I’m looking forward to appearing in the Supreme Court of BC tomorrow to obtain court approval of a comprehensive Settlement Agreement reached between parties to a wills variation claim, pursuant to s. 60 of the Wills, Estates and Succession Act. Although a complete and final settlement of the claim has been reached among all parties, pursuant to Rule 20-2(17) of the Supreme Court Civil Rules, a settlement is not binding without the approval of this Court if a party is under a legal disability.
As referenced above, the jurisdiction of the Court to vary a will is derived from Division 6 of the Wills, Estates and Succession Act. Section 60 of the Act states:
Despite any law or enactment to the contrary, if a will-maker dies leaving a will that does not, in the court’s opinion, make adequate provision of the proper maintenance and support of the will-maker’s spouse or children, the court may, in a proceeding by or on behalf of the spouse or children, order that the provision that it thinks adequate, just and equitable in the circumstances be made out of the will-maker’s estate for the spouse or children.

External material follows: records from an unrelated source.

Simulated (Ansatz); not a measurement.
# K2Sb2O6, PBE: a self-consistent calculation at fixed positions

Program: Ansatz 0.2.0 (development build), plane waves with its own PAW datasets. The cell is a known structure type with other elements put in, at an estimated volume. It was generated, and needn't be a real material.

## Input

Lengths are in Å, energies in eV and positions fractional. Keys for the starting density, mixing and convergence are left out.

In the leading Supreme Court of Canada decision Tataryn v. Tataryn, the court concluded that the objective is to allow for judicial interference, at its discretion, with testamentary freedom where a spouse or child has not been left with adequate, just and equitable provision. The basic approach in Tataryn was to assess, objectively, the legal norms and moral norms owed by the deceased to his or her spouse and/or children. The Court held that the test is that of a judicious parent, assessed in view of current societal legal norms and moral norms. Tataryn also held that all legal and moral claims against an Estate should be satisfied if the size of the Estate permits.
In this case, counsel and the parties were able to work together collaboratively to arrive at a resolution of this estate matter that met the needs and objectives of all the parties. The Public Guardian and Trustee had no objection to the proposed variation of the Will. Thinking positively that we will be successful in obtaining court approval tomorrow, this will be a favourable outcome for all the parties concerned.